# Validating Bigmali At Scale

We have generated the bigmali inference with synthetic datasets with masses from the Millennium Simulation ('orig' ndarray) and from the prior ('prior' ndarray). In this notebook we analyze these inferences.



In :

%matplotlib inline

import corner
import matplotlib.pyplot as plt
import pandas as pd
import numpy as np
from matplotlib import rc
from bigmali.hyperparameter import get
from scipy.stats import lognorm
rc('text', usetex=True)




In :

truths = get()
truths.remove(235000000000000.0)



### Original Masses from Millennium Simulation

Note that the weights in these corner plots are relative log-likelihood weights, as opposed to likelihood weights.



In :

corner.corner(orig[:,:4],
labels=[r'$\alpha_1$',r'$\alpha_2$',r'$\alpha_4$',r'$S$'],
weights=(orig[:,4] - orig[:,4].min()) / abs(orig[:,4].min() - orig[:,4].max()),
quantiles=[0.16, 0.5, 0.84],
show_titles=True,
truths=truths,
smooth1d=True
);






### Masses Drawn From Prior

Again, note that the weights in these corner plots are relative log-likelihood weights, as opposed to likelihood weights.



In :

corner.corner(prior[:,:4],
labels=[r'$\alpha_1$',r'$\alpha_2$',r'$\alpha_4$',r'$S$'],
weights=(prior[:,4] - prior[:,4].min()) / abs(prior[:,4].min() - prior[:,4].max()),
quantiles=[0.16, 0.5, 0.84],
show_titles=True,
truths=truths,
smooth1d=True
);






### Highest Weight Hyperpoint

Again, it is not close to true hyper-point.



In :

ma1, ma2, ma4, maS, l = prior[prior[:,4].argmax()]
best = [ma1, ma2, ma4, maS]
labels = [r'$\alpha_1$', r'$\alpha_2$', r'$\alpha_4$', r'$S$']
for i in xrange(4):
for j in xrange(4):
plt.subplot(4,4,i*4+j+1)
plt.scatter(prior[:500,i], prior[:500,j], alpha=.6)
plt.scatter(best[i], best[j], color='gold')
plt.scatter(truths[i], truths[j], color='red')
plt.xlabel(labels[i])
plt.ylabel(labels[j])
plt.gcf().set_size_inches((12,12))
plt.tight_layout()






Failure Mode 1: The posterior is not accurate, precise, or meaningful.

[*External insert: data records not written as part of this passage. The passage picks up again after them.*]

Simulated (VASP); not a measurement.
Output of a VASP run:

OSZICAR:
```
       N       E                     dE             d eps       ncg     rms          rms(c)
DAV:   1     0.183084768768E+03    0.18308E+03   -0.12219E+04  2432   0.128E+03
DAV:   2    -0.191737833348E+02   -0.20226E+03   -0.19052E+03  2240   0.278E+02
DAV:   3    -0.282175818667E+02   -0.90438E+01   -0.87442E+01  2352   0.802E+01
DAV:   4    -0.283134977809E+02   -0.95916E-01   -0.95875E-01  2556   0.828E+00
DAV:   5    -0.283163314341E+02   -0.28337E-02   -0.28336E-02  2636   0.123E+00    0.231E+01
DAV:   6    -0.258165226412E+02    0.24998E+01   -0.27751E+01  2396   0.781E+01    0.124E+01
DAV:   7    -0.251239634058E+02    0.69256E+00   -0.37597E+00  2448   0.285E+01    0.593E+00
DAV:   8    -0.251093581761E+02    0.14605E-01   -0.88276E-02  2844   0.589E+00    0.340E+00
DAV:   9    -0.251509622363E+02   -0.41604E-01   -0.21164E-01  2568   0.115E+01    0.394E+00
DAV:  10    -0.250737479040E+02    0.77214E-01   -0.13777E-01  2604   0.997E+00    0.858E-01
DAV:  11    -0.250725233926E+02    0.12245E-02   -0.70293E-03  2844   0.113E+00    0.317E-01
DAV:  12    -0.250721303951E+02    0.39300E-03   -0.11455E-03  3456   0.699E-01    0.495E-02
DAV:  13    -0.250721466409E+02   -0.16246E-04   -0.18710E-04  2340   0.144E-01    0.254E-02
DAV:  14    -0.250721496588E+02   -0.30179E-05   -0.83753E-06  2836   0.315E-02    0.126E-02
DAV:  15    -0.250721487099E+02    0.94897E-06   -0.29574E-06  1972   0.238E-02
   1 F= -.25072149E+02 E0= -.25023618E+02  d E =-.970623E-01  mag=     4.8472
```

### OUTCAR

### Loglikelihood of Hyperseed

The point with highest likelihood does not appear to be close to the hyper-seeds (fixed hyper-parameters that generated the mock dataset). Next we compute the likelihood of the hyper-seed. We see that its log-likelihood does not fall to the right of the distribution, as we would hope.



In :

plt.title('Distribution of Log-Likelihood Weights')
plt.xlabel('Log-Likelihood')
plt.ylabel('Density')
plt.hist(prior[:,4],bins=500, normed=True, label='samples', alpha=0.5)
plt.gca().axvline(-987878.65344367269, label='hyperseed', color='r') # the likelihood of true hyper-point
plt.legend(loc=2);






Zooming in on the far right of this distribution ...



In :

plt.title('Distribution of Log-Likelihood Weights')
plt.xlabel('Log-Likelihood')
plt.ylabel('Density')
plt.hist(prior[:,4],bins=500, normed=True, label='samples', alpha=0.5)
plt.gca().axvline(-987878.65344367269, label='hyperseed', color='r') # the likelihood of true hyper-point
plt.xlim([-1000000, -975000])
plt.legend(loc=2);






Failure Mode 2: The weight discrepencies are enormous and hence we end up with one sample dominating the inference.

### Analyzing Weights In Each Hyperparameter Variable

Next we break up the inference samples into three equally sized buckets (low, medium, high) based on their weights. Then we plot histograms of these buckets for each hyper-parameter. Ideally we would see the good bucket adjacent to the hyper-seed and the bad bucket furthest away. This is not what we observe. We see limited difference between buckets.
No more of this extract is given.